Though addressed to Putin, the open letter seemed intended as well for Trump’s attention. And it was not clear whether Zelenskyy’s appeal was meant to jump-start talks or to denigrate a potential negotiating counterpart.
Woven into the offer for peace talks were needling remarks about a strongman leader unable to defend his own capital, Moscow, or a second city, St. Petersburg, from a nation Putin invaded 4 1/2 years ago with the goal of a quick win.
“After 26 years in power, age is beginning to take its toll,” Zelenskyy wrote to Putin, who is 73, turning the knife. Zelenskyy, who is 25 years younger, has pointed to the Russian leader’s age to cast doubt on the stability of Russia’s one-man-rule political system.

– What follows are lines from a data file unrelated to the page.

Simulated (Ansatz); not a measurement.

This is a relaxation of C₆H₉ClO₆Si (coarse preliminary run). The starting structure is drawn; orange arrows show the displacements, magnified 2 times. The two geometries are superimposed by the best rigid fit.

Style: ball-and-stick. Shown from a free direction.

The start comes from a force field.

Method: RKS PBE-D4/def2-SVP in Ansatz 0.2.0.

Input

The letter also touched on reports of rising discontent in Russia over gasoline shortages from attacks on refineries, as well as inflation and war fatigue.
Most independent analysts of Russia’s politics say Putin is not vulnerable to internal unrest.
The letter was posted a day after a drone strike on an oil depot outside St. Petersburg and a day before Putin is scheduled to deliver a speech to an economic conference at a venue outside that city Friday. The attack sent a huge cloud of black smoke wafting over the highway leading from the city to the conference site.
The letter appeared to be at least in part a publicity move, trumpeting the long-range drone strike on St. Petersburg, which had both an economic and a psychological impact on Russia. Even before that attack, Putin scaled down a Victory Day parade in Moscow last month amid worries of other Ukrainian strikes.
“Now we can all see that Russians are finally becoming less comfortable with this reality,” Zelenskyy wrote.
In his appeal for direct talks to end the war, Zelenskyy asked for a process apart from that led by the Trump administration. Running for election, Trump promised to end the war in a day, only to have talks stretch out now more than a year.
Zelenskyy wrote that the United States had failed to deliver on what he said was an apparent agreement between Trump and Putin.
“We have heard that you were promised in Alaska the resolution of certain issues concerning Ukraine and Europe,” Zelenskyy wrote, referring to a summit last summer in Anchorage. Russia has said that Trump agreed that Ukraine would cede land for peace. Ukraine has not done so.
“You can see for yourself that Ukrainian and European issues are not decided in Anchorage,” Zelenskyy wrote.
What Zelenskyy might gain from the mixed tactic of poking the bear while appealing for peace is unclear.
Early in his presidency, he adhered to a policy of refraining from provoking Putin, aides have said. That has shifted.
The letter and the provocative drone strike might buoy spirits inside Ukraine. It might also send to an audience of one — Trump — a message about Putin’s declining fortunes. Or it might help stoke domestic discord inside Russia.
In any case, in Ukraine, Russia is seen able to do little in retaliation with missile strikes that it has not already done.